Morehead State strongly against UPike proposal

By: Andy Cunningham Email
By: Andy Cunningham Email

Some Kentuckians voiced how they feel about the possibility of a private university becoming public.

A forum took place at Morehead State University at 9 a.m. Friday to discuss legislation that would make the University of Pikeville a public school.

Already, the Rowan Fiscal Court has adopted language that says UPike going public would hurt Morehead State University and the local economy.

Morehead State University Regents and the President followed this morning, by voting unanimously to pass a resolution opposing House Bill 260 that would pave the way for UPike to become Kentucky's ninth publicly funded university.

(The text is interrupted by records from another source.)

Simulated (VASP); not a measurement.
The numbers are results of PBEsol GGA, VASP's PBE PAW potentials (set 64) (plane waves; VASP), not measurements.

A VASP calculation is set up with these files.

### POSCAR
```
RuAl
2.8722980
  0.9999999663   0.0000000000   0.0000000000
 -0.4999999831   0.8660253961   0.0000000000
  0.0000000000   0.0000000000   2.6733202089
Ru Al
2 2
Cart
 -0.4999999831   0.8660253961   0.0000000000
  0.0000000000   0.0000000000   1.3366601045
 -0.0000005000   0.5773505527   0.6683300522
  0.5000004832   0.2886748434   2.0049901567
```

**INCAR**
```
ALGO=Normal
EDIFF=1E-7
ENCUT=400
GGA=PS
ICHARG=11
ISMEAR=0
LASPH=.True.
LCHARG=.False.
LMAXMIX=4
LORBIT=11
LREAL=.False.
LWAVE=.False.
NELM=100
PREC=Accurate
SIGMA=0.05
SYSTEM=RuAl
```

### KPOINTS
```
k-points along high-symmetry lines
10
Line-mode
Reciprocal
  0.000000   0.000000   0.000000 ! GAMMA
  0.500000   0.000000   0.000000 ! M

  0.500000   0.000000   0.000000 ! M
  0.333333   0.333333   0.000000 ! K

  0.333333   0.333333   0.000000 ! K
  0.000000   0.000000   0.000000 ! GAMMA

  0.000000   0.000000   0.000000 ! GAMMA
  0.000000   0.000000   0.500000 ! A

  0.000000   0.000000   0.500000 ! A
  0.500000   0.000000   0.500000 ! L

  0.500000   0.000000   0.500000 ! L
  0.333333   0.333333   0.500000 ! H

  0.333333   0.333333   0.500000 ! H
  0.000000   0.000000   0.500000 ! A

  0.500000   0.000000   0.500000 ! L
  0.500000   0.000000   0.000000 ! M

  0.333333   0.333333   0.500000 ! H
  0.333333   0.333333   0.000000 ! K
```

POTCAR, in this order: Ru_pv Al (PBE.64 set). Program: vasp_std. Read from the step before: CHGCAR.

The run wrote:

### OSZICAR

"In the economy we are living in right now, where Kentucky has a structural unbalance to the budget, meaning we are spending more money than we take in as a commonwealth, it doesn't make any sense to be talking about adding another public university," said Wayne Andrews, Morehead State University President.

The proposal would take $13 million in coal severance tax money to fund the addition of the University of Pikeville into the state university system.

That amount would significantly reduce the tuition costs at UPike from the current $16,000 to around $7,000.

However Andrews argues, the financial needs of the university would go far beyond that amount.

Rather, he says, the $13 million a year could be used to fund and provide scholarships to students in coal counties.

Lawmakers in Frankfort will hear the UPike proposal next week.

Friday morning's forum at Morehead State was held in the Adron Doran University Center.